LNG Trade Surges

Location: New York
Author: Economist Intelligence Unit
Date: Monday, May 15, 2006
 

COUNTRY BRIEFING - FROM THE ECONOMIST INTELLIGENCE UNIT

Global trade in liquefied natural gas (LNG) grew by 7.8% in 2005 compared with the previous year, with Spain, France and India among the fastest growing markets, and Qatar and Australia showing the largest increases in sales, according to the annual report of the Paris-based International Group of LNG Importers (GIIGNL).

LNG entails cooling natural gas to minus 160 degrees Celsius and transporting it aboard specially fitted tankers to terminals at which it is converted back to gaseous form. It currently accounts for just over 20% of the global gas trade, with pipelines making up the remainder. Within 20 years, LNG trade is expected to outstrip pipelines, with increasing quantities sold on the spot market, rather than on the basis of long-term contracts, which are the norm today. The principal advantage of LNG is that it offers importers a wider choice of supplier, which will be enhanced as spot trading grows.

The GIIGNL report shows that LNG trade in 2005 reached a total 141.7m tonnes (which is equivalent to 176.7bn cu metres of natural gas, according to conversions taking into account the various densities of LNG at different plants). The ranking among the largest importers remained the same as in previous years, with Japan leading the field by a long margin with imports of 58.1m tonnes, 1.8% up on 2004. South Korea was in second place (22.5m tonnes), followed by Spain (17m tonnes) and the US (12.7m tonnes).

Europeup by 20%

Much of the growth in LNG sales during the year was accounted for by Europe, whose imports increased by 21% to 36m tonnes. Most of this increase was accounted for by Spain and France, which have contracts to import LNG from two newly opened plants in Egypt. Last year also saw the resumption of LNG imports by the UK, which has reactivated its Isle of Grain terminal, mothballed since the 1960s. The Asian market grew by 4.6%, owing to the arrival of India as a significant player, importing 5.7m tonnes, mainly from Qatar. North American imports declined slightly to 13.4m tonnes, but that was related mainly to the effects of Hurricane Katrina.

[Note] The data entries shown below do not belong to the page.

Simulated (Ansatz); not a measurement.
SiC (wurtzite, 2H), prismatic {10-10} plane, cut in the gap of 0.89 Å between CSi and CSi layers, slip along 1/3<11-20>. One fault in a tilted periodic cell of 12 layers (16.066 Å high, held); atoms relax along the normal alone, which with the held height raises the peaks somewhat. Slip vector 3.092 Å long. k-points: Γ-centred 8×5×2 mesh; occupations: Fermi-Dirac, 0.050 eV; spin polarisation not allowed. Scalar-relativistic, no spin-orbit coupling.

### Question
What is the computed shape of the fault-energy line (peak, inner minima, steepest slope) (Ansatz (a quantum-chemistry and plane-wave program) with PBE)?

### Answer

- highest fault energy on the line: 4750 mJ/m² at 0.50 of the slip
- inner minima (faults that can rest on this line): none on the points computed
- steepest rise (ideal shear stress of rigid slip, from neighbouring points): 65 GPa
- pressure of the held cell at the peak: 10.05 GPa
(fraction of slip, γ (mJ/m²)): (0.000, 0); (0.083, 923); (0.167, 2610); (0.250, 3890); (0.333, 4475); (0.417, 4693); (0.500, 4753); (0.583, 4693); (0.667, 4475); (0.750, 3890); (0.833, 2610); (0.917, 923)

The rankings of top LNG suppliers also remained the same in 2005, but the pecking order has changed in recent months with the start-up of a new LNG train in Qatar, propelling the Gulf Arab state from third to top position. The largest supplier last year was Indonesia, with sales of 23.5m tonnes, followed by Malaysia (21.9m tonnes), Qatar (20.7m tonnes), Algeria (18.7m tonnes), Australia (11.4m tonnes) and Trinidad & Tobago (9.9m tonnes). Among the major suppliers, exports from Indonesia declined by 5.6%, while those from Malaysia (up 9%), Qatar (13.3%) and Australia (27%) all increased. Egypt was a new entrant to the market, with sales of 5m tonnes, following the start-up of its first plant, in Damietta, at end-2004, and two more trains at Idku in April and September 2005.

Next wave

According to the GIIGNL survey last year also saw the signing of 16 long- and medium-term sales and purchase agreements, involving the supply of 23.9m t/y of LNG from existing producers (Australia, Qatar, Malaysia, Oman and Egypt) and from new players (Russia--from Sakhalin II--Iran and Yemen). The prospective buyers are Japan, India, South Korea, Taiwan, Belgium, Spain and the US. An additional seven Heads of Agreement were signed during the year, of which six involved supplies to Japan (from Russia and Australia) and the other was a deal between Algeria and the US.

Such contracts dominate the LNG market, but spot sales are becoming increasingly common, accounting for 13% of global trade in 2005. The spot market has more than doubled since 2002, mainly as a result of rapid growth in such sales to the US, which accounted for 43% of the market in 2005, followed by Spain and South Korea.

The start-up of the two Egyptian plants has brought the number of LNG liquefaction sites in the world to 17, with a total 76 individual trains and combined capacity of 175m t/y. Average utilisation in 2005 was 81%. There are currently 51 regasification terminals in the world, including four that started up in 2005 (Isle of Grain, Gulf Gateway in the US, Hazira in India and Gwangyang in South Korea). There total send-out capacity is 477bn cu metres of natural gas per year. Over the next few years both liquefaction and regasification capacities are set to increase rapidly.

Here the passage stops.